I have no idea who Alf Garnet is, and I can't find reference to any "Alf Garnet defence". I think you're talking about Poe's Law.
Here's one clip (of a full scene from what I can tell) that I found. The joke? A black guy is in the room for Alf's racist rant. The rant isn't what's funny, it's the dramatic irony of him delivering this rant without realizing there's someone of that group in the room behind him. And then he's embarrassed when he finds out—embarrassed about his racism, which is played straight but is only "funny" because he was racist in front of the group he was racist towards. There's no commentary on how bad his racism is here, only that he accidentally exposed it to a member of the group he is racist against.
This is completely different than what I described above about the Office. Alf Clausen isn't the joke, the situation is the joke. He's otherwise portrayed as a straight racist from what I can see here. Michael Scott, and the Office, are not even remotely in the same realm of humour, intent, writing, or delivery as this Alf Garnet show. Michael Scott is repeatedly shown to be caring, loving, and a completely obtuse moron. He's Homer Simpson/a dog who tries to do right the wrong way, he's not a cantankerous old racist who gets to go on long right-wing diatribes that the show then tries to say "just kidding!" over. Comedy is already hard enough to discuss because it's extremely nuanced and conditional compared to most other things, but this is a disingenuous flattening. The closest to this I can think of is the Colbert Report, and that show activated Poe's Law like little else, and yet I still anyone would reasonably argue that we should just abandon satire just in case Poe's Law happens.

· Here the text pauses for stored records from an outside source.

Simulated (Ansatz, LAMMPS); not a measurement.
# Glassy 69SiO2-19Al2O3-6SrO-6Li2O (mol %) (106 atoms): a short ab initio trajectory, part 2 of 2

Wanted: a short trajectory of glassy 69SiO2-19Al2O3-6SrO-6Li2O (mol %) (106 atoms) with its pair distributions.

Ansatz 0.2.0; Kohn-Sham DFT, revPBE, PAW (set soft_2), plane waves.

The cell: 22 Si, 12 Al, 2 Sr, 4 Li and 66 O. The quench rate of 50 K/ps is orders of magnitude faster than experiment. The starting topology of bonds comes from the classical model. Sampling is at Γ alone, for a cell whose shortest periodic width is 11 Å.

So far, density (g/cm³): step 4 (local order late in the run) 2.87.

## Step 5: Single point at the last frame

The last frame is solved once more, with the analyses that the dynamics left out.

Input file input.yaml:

Quite frankly, the difference just seems to be that this Alf Clausen show was badly written and accentuated the wrong thing, whereas the Colbert Report and the Office (US) have much higher quality writing and don't accidentally make the bigotry seem admirable. Of course there will be people who take things the wrong way (and this is more about Colbert than the Office), but we cannot let them set the "DO NOT FILL PAST LINE" mark for satire.
Further, the idea that people are only laughing at the word "retard" when the Office uses it only arises if that clip above is watched completely out of context. This is a sitcom show, and this is the second part of a single scene. Audiences are watching the whole scene, and do not have a tendency to forget scenes halfway through. It is only when people take scenes and lines, divorce them from all context, and then put them out unaccompanied that it can be taken the wrong way.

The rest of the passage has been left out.